Meghalaya Chief Minister Mukul Sangma has been lobbying New Delhi to lift a ban on dangerous, small-scale coal mining operations in his state, without disclosing that his wife owns several mines there, according to documents.
So-called "rat-hole" mining practised in Meghalaya state killed thousands of workers, including children, before the ban was imposed in April last year. At its peak the state produced coal worth $4 billion a year, or about a tenth of India's total production, nearly all from this form of small-scale mining.
In half a dozen letters to the central government, Sangma's administration has asked for help to revoke the ban imposed on rat-hole mining in the state by the National Green Tribunal (NGT), India's environment court.
Sangma argues that the industry forms a large part of the impoverished state's income and the prohibition violates tribal law. He also plans to propose an alternative plan to regulate mining and address the court’s environmental concerns.
In the letters, he does not say that his lawmaker wife, Dikkanchi D. Shira, owns six mines in the state. However, Sangma has said his family's interest in the mines was publicly known.
A senior central government official with direct knowledge of the matter confirmed that Sangma had not talked about his family's ownership of the mines during discussions with New Delhi.
In an interview, Sangma denied any conflict of interest.
He said he had declared his family's interest in the mines to the election commission during state elections in 2013, as required under the country's polling laws. He had told the president of his political party about the mines as well.
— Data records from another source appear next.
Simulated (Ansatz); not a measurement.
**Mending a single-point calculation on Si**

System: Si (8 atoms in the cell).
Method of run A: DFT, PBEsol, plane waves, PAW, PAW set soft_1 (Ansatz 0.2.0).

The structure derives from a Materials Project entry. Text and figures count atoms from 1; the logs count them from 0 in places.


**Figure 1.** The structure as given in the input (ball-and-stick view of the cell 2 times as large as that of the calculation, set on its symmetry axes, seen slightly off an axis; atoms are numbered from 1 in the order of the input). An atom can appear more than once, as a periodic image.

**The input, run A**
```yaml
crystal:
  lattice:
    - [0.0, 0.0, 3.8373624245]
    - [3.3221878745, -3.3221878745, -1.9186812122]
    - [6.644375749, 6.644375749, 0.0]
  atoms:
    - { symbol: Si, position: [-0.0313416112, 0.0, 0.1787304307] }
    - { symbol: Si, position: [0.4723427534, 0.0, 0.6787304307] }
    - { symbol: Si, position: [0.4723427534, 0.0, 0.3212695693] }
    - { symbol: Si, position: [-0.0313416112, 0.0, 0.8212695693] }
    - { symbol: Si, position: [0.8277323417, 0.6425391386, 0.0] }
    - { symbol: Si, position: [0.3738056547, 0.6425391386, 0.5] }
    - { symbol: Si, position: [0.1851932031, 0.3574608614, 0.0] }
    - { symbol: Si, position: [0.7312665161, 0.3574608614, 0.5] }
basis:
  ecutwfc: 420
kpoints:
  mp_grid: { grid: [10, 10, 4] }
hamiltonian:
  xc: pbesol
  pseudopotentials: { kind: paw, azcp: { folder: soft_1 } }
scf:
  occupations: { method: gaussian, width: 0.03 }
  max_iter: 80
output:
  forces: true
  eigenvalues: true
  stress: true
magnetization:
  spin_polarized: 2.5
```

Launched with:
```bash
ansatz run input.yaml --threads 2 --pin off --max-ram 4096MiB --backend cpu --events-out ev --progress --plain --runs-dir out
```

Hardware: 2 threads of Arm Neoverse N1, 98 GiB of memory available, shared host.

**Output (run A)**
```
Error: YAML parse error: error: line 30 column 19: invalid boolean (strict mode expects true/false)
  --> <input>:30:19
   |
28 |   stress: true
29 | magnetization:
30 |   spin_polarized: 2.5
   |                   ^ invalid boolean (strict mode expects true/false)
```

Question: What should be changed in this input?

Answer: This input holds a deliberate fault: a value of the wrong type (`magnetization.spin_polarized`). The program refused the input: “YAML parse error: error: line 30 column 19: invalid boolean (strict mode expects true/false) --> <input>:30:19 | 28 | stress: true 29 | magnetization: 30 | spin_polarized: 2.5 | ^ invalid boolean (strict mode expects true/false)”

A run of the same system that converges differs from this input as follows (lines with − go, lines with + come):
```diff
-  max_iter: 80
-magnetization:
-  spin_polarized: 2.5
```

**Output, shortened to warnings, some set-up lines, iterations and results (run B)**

"I was fortunate to get married to a rich wife, who inherited the mines," Sangma said.
He said his wife's mines were in "running condition", but they stopped extracting coal after he first became chief minister of the state in 2010. Sangma has held several ministerial positions since 1998.
There is no law on conflict of interest in India for ministers.
An expert said Sangma's actions violate the government’s code of conduct that calls for ministers and their immediate families to sever ties with any business that depends "on licenses, permits, quotas, leases, etc., received or to be received from the government concerned."
The code is not legally binding and carries no penalties for violations. "If your wife owns a certain mine, and you as the chief minister are writing letters, then it's a case of the office of the chief minister being used in support of a private business," said Ashutosh Kumar Mishra, executive director of Transparency International in India.
Sangma said his push did not violate the code. "We know our responsibilities," he said, but declined to elaborate.
Private coal mining in Meghalaya, estimated to have 576 million tonnes or 0.2 percent of the country's total reserves, started in 1894. The practice became illegal in the 1970s, when India nationalised coal mines and gave state-run Coal India (COAL.NS), the world's top coal miner, a monopoly.
Still, private miners continued to operate there and the federal government did not interfere, given the state's remote location and the low quality of its coal.
Nearly all mines in Meghalaya use the rat-hole mining method. Workers, often children, go down hundreds of feet on bamboo ladders and dig out coal from narrow, horizontal seams. There are frequent accidents. It also pollutes water bodies and kills fish.
Impulse Social Enterprises, a non-profit that filed a petition in the National Green Tribunal that led to the ban, said 10,000 to 15,000 people were believed to have died in rat holes between 2007 and 2014 in Meghalaya.
P.B.O. Warjri, Meghalaya's top bureaucrat, acknowledged workers had died in mining accidents. He did not say what steps the government had taken.
Despite the NGT’s ban, some mines continue to operate.
A visit in September to Sutnga village in the state’s main mining area showed cranes lifting coal out from a rat hole, while men filled two trucks for transport.
Sangma told Reuters he will act against anybody found violating the court order.